Queen’s Gambit

Queen's GambitQueen’s Gambit by Elizabeth Fremantle

My rating: 5 of 5 stars

Setting: England, London, Greenwich Palace, Whitehall Palace
Time: 1543-1549

Main characters: Henry VIII, Katherine Parr, Thomas Seymour, Dot Fownten (Dorothy Fountain)- chamberer to Katherine Parr.

First paragraph, Chapter I: “There has been a late snowfall and the covered turrets of Whitehall Palace disappear against a tapioca sky. The courtyard is ankle deep in slush and, in spite of the sawdust that has been strewn in a makeshift path across the cobbles, Katherine can feel the wet chill soaking through her shoes, and the damp edges of her skirts flick bitterly at her ankles. She shivers, hugging her thick cloak tightly about her as the groom helps Meg dismount.”

Favorite lines: “The laughter stops, leaving the room momentarily silent. There is an uncomfortable truth beneath the humor–even the innocent can fall. Meg sits still as a stone with a hand over her mouth. Sister Anne hides her face behind her fan, but her eyes betray her thoughts. If her sister falls, her family will tumble with her. Even Stanhope, who has whinnied laudest of them all, is shut up, though she loathes her brother-in-law and would gladly see him humiliated. Only Elizabeth laughs blithely. Is she too young to understand, or is she as callous as some say?” p. 181

“The women drop into deep curtsies, eyes glued to the floor. He heaves himself into the room and stands in his ermine and his armor of intricately embellished robes, the quilting and gilding and embroidery, and the embarrassingly large codpiece peeking out from the folds of his gown like some monstrous pet.” p. 275

I thought this was a very impressive debut novel. The author’s eye for detail, and her use of only the present tense throughout the book puts you right there in the room. I found it distracting at first, but as I got used to it I liked it. It’s almost like watching a play or reading a script. She deftly conveys the tension of living at court, husband to an unpredictable and dangerous man, the undercurrent of religious conflict and uncertainty, the intrigues of the Howard and Seymour families and the Privy Council, and the parallel story of Dot which gives something of an upstairs/downstairs look at the lives of the nobility and the servants. I read two-thirds of the book before discovering there was an audiobook version (performed by Georgina Sutton) which I have finished – nevertheless, I also plan to finish reading the book so I can continue to savor it!

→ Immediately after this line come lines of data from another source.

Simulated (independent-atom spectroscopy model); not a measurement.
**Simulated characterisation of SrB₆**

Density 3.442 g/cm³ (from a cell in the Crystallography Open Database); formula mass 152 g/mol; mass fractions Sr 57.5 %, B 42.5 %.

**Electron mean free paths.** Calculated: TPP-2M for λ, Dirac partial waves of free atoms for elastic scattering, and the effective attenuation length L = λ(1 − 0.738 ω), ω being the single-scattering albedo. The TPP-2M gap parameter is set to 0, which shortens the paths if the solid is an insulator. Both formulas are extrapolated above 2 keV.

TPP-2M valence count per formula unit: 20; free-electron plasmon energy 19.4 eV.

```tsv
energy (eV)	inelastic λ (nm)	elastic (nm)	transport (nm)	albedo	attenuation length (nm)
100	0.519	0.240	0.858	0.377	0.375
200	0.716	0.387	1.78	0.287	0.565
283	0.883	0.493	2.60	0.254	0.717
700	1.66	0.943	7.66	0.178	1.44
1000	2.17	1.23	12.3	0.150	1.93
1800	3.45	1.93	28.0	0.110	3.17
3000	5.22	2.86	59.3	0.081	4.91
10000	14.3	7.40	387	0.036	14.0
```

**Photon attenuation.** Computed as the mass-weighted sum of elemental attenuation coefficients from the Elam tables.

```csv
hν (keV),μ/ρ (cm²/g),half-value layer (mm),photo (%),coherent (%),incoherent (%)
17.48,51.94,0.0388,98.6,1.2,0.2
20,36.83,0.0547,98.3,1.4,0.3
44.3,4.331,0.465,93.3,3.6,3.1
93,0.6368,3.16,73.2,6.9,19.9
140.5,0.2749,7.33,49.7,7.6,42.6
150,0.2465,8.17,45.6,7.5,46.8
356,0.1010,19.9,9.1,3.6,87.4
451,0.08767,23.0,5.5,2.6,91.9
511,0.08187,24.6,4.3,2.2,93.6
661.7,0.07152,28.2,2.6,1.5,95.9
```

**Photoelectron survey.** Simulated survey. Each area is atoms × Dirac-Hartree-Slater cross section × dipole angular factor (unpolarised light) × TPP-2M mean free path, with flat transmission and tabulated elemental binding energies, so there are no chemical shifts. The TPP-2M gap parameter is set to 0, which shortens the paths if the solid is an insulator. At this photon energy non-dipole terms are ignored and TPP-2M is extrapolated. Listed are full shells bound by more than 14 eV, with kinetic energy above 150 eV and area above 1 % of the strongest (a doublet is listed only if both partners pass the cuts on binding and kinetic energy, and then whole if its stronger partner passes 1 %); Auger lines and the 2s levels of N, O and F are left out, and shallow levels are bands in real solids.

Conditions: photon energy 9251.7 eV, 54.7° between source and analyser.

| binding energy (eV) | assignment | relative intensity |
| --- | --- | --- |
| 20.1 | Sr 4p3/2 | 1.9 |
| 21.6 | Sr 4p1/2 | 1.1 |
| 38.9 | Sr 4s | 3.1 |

Description: The court of Henry VIII is rife with intrigue, rivalries and romance – and none are better placed to understand this than the women at its heart. Katherine Parr, widowed for the second time aged thirty-one, is obliged to return to court but, suspicious of the aging king and those who surround him, she does so with reluctance. Nevertheless, when she finds herself caught up in a passionate affair with the dashing and seductive Thomas Seymour, she believes she might finally be able to marry for love. But her presence at court has attracted the attentions of another. Captivated by her honesty and intelligence, Henry Tudor has his own plans for Katherine and no one is in the position to refuse a proposal from the king. So with her charismatic lover dispatched to the continent, Katherine must accept the hand of the ailing egotistical monarch and become Henry’s sixth wife – and yet she has still not quite given up on love

About the author: Elizabeth Fremantle holds a first in English and an MA in creative Writing from Birkbeck. As a Fashion Editor she has contributed to various publications including Vogue, Elle, Vanity Fair and The Erotic Review and has had her fiction published in The Mechanic’s Institute Review. She presently works as a reader for Literary Scouts, Anne Louise Fisher Associates, whilst working on a series of novels based around the Tudor court, the first of which is QUEEN’S GAMBIT.